Tuesday, October 30, 2012

The Team That Might Change Everything

Everett Golson is just one of the winners on Notre Dame's team
that just might be changing everything.

Looking back on it now, maybe November 13, 2010, WAS the day that changed it all.
That was the day Notre Dame’s fan base, reeling after back-to-back ridiculous losses to Navy and Tulsa, sandwiched around the tragic (and easily preventable) death of student videographer Declan Sulivan, might have been saved from the abyss.
Every sports fan can probably tell you the day, or the moment, that they feel their team hit rock bottom, and for me, anyway, going into that game with Utah, that’s where Notre Dame football was. 4-5 against what had appeared pre-season to be the easiest (and dumbest) schedule in Notre Dame history. Everyone in the media justifiably calling for Brian Kelly’s head on a stick after the gross negligence that led to Sullivan’s death. The team itself riddled with injuries that sidelined Notre Dame’s leading passer, rusher AND receiver for the team’s final three games. No end seemed in sight.
The Irish shockingly destroyed Utah that day. Utah had been ranked in the top five at one point before getting obliterated by TCU. The Utes ended up being proven as something of a fraud by season’s end, but on this day nobody cared. ND had suffered consecutive humiliating Senior Day defeats to Syracuse and UConn, and for a graduating class whose freshman year was the reprehensible 2007 season, and whose sophomore and junior years hadn’t been much better, the Utah game was, finally, a sign of hope.
ND won the rest of its 2010 games, beating Army, USC and Miami to close out the year. After the disappointment of 2011, though, the momentum of November 2010 was largely forgotten.
But now that Notre Dame is 8-0, with only USC posing a serious threat to what would be, unthinkably, Notre Dame’s first undefeated regular season since 1988, maybe that was the day that changed the Kelly era - not so much for Kelly himself or even for the team as much as for the fans.
That day allowed them to believe. To believe that Notre Dame could enter a game with a highly-regarded opponent and prove themselves. To believe that an Irish team wouldn’t toss their tail between their legs and run at the first sign of trouble. To believe that ND had toughness again.
In the grand scheme of things it was nothing, a mediocre team playing its best game against an overrated Mountain West opponent. But I don’t know if last Saturday would’ve been possible without it.

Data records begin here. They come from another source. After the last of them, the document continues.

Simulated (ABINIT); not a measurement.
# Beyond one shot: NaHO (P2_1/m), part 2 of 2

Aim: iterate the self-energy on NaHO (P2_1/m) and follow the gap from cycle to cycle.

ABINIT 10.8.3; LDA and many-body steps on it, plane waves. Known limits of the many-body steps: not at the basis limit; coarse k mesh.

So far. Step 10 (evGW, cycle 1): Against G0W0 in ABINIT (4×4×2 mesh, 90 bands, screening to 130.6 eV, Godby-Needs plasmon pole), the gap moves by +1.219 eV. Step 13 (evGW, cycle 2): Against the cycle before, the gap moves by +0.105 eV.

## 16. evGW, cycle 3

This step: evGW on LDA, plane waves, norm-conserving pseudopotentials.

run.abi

I wanted to soak every second of it in. After the Irish exploded for 17 points in the back half of the fourth quarter to spank Oklahoma 30-13 in their own house — the Sooners’ worst home loss since 1997 — all I wanted to do was watch.
See, Notre Dame fans my age aren’t used to this. Playing in big games? Sure. Competing in big games? Absolutely. Winning big games? Hell, no.
I was two the last time ND won the national title. I was seven the last time they were a serious competitor for one. One of my first Notre Dame memories is of my mother crying on the floor of our house because Boston College had just pulled a 41-39 upset of the Irish out of their collective butts, giving poll voters the excuse they needed to vote Florida State the national champion over the Irish even though ND had overpowered them just a few weeks prior. I remember trying to convince my mother it was ok because “it’s not like they can make them #1 and us #17”, which was BC’s ranking coming in. I was a kid. I was dumb.
Almost two decades later, it was me tearing up. But it was out of happiness.
Absolutely no one gave the Irish a chance. I don’t think a single pundit that didn’t once coach at Notre Dame picked the Irish to win the game. Oklahoma’s offense would be too much. The Irish offense would need to score. The young secondary was going to be exposed. ND lacks the team speed to keep up with the Sooners (sorry, channeled the Blind Oracle of Bristol for a moment).
It wasn’t until Cierre Wood burst through the middle to find no Oklahoma defenders waiting for him that I stopped believing them. Touchdown. 7-3 Irish.
The doubt crept back in, though, as ND’s offense struggled after that. Only 6 points for essentially three quarters as Oklahoma crept closer. How Notre Dame’s defense kept Oklahoma from scoring until that fourth-quarter plunge by the Bell-dozer is beyond me. Every drive was teeth-grittingly nerve-racking. When it got to 13-13, it looked like this was going to be another classic loss that prompted me to bestow a motto on Notre Dame sports a few years ago: “Good enough to make you care. Bad enough to make you wish you didn’t.”
But Everett Golson is a winner. To complete that long bomb, in Norman, with everything on the line, showed pure guts. He scored a moment or two later. It’s all a blur from there. Manti’s interception that clinched a trip to New York in December, barring catastrophe. Brindza’s you’re-damn-right-I-can-be-a-clutch-kicker 46-yard field goal that would’ve been good from 56. Another stop and a Riddick touchdown run just for good measure.
My favorite part, though, was the last play of the game. ND, not going full-speed anymore, still bulling in and sacking Landry Jones. Jones and his offensive line getting up slowly, physically beaten. They didn’t bother to run another play, although there was time. They didn’t want any more. Notre Dame had beaten the will out of them.
It was a glorious sight, one I have never seen as a Notre Dame fan. Anyone can win a game. It takes a special team to squeeze the will to compete out of your opponent.
Apparently this Notre Dame team is special. Pittsburgh, Boston College, Wake Forest and USC are all that stands in the way of 12-0. The BCS chips may or may not fall Notre Dame’s way if that happens.
While it’s definitely in the back of my mind, right now I don’t care that much about the BCS. I want 12-0. I want perfection. I want this team to become legends.
Because they deserve it.
Because WE deserve it.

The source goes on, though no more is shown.